Review: TIFT’s ‘Cock’ enters the fighting ring with big play energy

Revival of 2009 Bartlett play digs its talons into profound questions of sex and identity

What: Cock
Where: Artists Play Studio at Carlaw Industrial Complex, 388 Carlaw Ave.
When: Now, until Fri., Jan. 31
Highlight: Kathleen Black’s grungy production design
Rating: NNNN (out of 5)
Why you should go: An immersive staging of an intense script, brought to life with a marvelous ensemble cast


SINCE ITS U.K. premiere in 2009, Mike Bartlett’s Cock has ruled the roost as a penetrating interrogation of sexual identity, fidelity and aggression. It centres around John (Jakob Ehman), whose previously unquestioned faith in his homosexual identity is shaken by a charming meet-cute with a woman (Tess Benger), resulting in unexpected romantic feelings that complicate his relationship with the man he’s always loved (Michael Torontow). Neither of the romantic rivals is ever named in the dialogue, referred to in the script and program as W and M, respectively. Talk Is Free Theatre’s (TIFT) intense revival, directed by Dylan Trowbridge, graces Toronto’s east end with a confident swagger that knows how to satisfy.

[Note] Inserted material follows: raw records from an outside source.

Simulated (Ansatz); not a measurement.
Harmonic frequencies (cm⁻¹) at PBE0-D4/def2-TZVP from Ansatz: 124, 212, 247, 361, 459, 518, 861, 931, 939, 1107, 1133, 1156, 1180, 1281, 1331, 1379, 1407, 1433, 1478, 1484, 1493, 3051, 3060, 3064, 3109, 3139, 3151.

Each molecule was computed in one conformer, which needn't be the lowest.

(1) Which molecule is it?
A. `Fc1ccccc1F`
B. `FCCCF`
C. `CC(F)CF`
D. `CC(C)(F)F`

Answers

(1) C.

This production’s coup (or coop?) de théâtre is undeniably its immersive staging in a grungy industrial space (production design by Kathleen Black), establishing a chilling semiotic dissonance when these surroundings are meant to stand in for a “very expensive home.” A bare bulb dangles above the room’s centre. The metal garage door through which the audience enters the space periodically rattles throughout the performance; it’s unclear if that sound is an intentional creative choice or the result of the drafty corridor outside, but it proves foundational to the ambience either way. The rectangular in-the-round seating configuration encircles the onstage action, though the actors spend much of their time in one of four seats that’s positioned in the middle of each row of spectators, like the railroads on a Monopoly board.

All of these details are poised to give the unmistakable impression of attending a cockfight, which isn’t necessarily unique to this production. Even the play’s Wikipedia page describes the third act as “reminiscent of a cockfight,” using four footnotes to evince that point.

Despite that comparison deriving so organically from the title, I’m a little sceptical that it’s really so fitting an analogy. How exactly is this dramatic scenario akin to a cockfight? The violence here is all psychic rather than physical. Its combatants are not all roosters, as it’s precisely the entrance of a hen that sets the conflict in motion. Moreover, I don’t believe cockfights typically involve a third participant for whose affections the other two are duelling. Fighting roosters probably have no personal stake in the action at all, being thrown into the ring by external forces beyond their control or comprehension. The staging’s intimate realism makes the audience’s gaze feel voyeuristic, rather than the event being orchestrated entirely for their amusement, to say nothing of gambling upon its outcome. To be clear, this critique is purely conceptual; experientially, the atmosphere that Trowbridge has conjured is spot on, even if the play’s animating metaphor is somewhat dubious.

Chin-stroking aside (for now), the other main reason to see this show is its marvellous ensemble cast. Ehman perfectly embodies all of John’s flaws and anxieties, from quivering like a frightened child in one moment to foaming at the mouth in the next. Torontow makes M’s complicated pain of betrayal remarkably legible, even while he tries so hard to be the strong adult in the room. Benger enters the scene as an adorkable inheritor of the manic-pixie-dreamgirl archetype but soon reveals more beneath the surface than that trope would usually imply. Kevin Bundy arrives late as a fourth character whose role is best left unspoiled, with the addition of his energy being a sheer delight. (It’s worth noting that Cock’s first preview was on the same day as the closing matinee of Mirvish’s Titanique, making this an especially impressive feat of stamina and gear-shifting for Torontow and Benger.)

There remains something a little curious about how the plot is only made possible by all of the characters collectively finding the concept of bisexuality virtually unfathomable. The word appears only once in the dialogue, shockingly close to the end, only to be flatly dismissed without any serious consideration. On one hand, we might chalk this up to 2009 apparently being ages ago, at least in terms of widespread understanding and tolerance toward diverse sexual identities outside the hetero/homo binary.

On the other hand, Bartlett seems to be pecking at a deeper philosophical query. What could have simply been a gendered twist on the familiar two-dates-to-the-prom sitcom setup is intensified by every character’s insistence that what’s at stake is less a matter of whom John loves and more a probing ontological question of who he is. The choice isn’t really about which complex individual he wants to be with but whether he’d prefer to be with M or W. Forget their rich characterizations; they might as well be stick figures on bathroom doors. In this Hamletian tragedy of indecision, John clashes with societal pressures to reduce his identity to sexual preference, with potentially self-obliterating effects.